Nope. Running and ready but with problem…
COLLECTIONS_HALTED – Agent have more collected records that allows his limit.
We can try to empty them.


019. Try to manually push upload data to OMS:

[oraagent@SERVER_NAME ~]$ emctl upload agent
Oracle Enterprise Manager Cloud Control 12c Release 2
Copyright (c) 1996, 2012 Oracle Corporation. All rights reserved.
---------------------------------------------------------------
EMD upload error:full upload has failed: Upload Recent Sending Statistics
________________________________
Channel=severity send[ms]=47 fsz=711
Channel=severity send[ms]=52 fsz=711
Channel=severity send[ms]=50 fsz=711
(....)
Channel=severity send[ms]=50 fsz=711
Channel=severity send[ms]=50 fsz=711
Channel=severity send[ms]=51 fsz=711
Channel=severity send[ms]=47 fsz=711
Channel=severity send[ms]=48 fsz=711
Channel=severity send[ms]=49 fsz=711
Channel=severity send[ms]=48 fsz=711
Channel=severity send[ms]=50 fsz=711
Channel=severity send[ms]=49 fsz=711
Channel=severity send[ms]=51 fsz=711
Channel=severity send[ms]=54 fsz=711
Channel=severity send[ms]=54 fsz=711

Avg send time=53.57441 milliseconds
Backoff Event List
________________________________
Upload Failure List
_______________________________
Connection Event List
_____________________________
Upload timed out before completion.
Number of files to upload before the uploadNow call: 49811, total size (MB): 24.047525
Remaining number of files to upload: 48706, total size (MB): 23.298267 (TIMEOUT)

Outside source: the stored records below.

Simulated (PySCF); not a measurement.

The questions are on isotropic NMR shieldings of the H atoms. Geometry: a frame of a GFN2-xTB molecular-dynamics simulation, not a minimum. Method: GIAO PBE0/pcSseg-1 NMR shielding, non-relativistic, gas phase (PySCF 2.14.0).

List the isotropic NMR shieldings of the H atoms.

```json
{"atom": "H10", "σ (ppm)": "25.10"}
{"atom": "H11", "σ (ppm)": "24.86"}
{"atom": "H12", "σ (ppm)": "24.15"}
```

This helps, but not too much. We got at start 51567 files ready to upload.
Now we still have 48706 remaining in queue.
But good… some of data are uploaded.


020. Solution for this moment? Erase of collected data… Maybe not – we try to upload again?
End of upload process:

(...)
Upload timed out before completion.
Number of files to upload before the uploadNow call: 44886, total size (MB): 20.724644
Remaining number of files to upload: 43764, total size (MB): 19.961292 (TIMEOUT)

Again part of data are sent to the management server.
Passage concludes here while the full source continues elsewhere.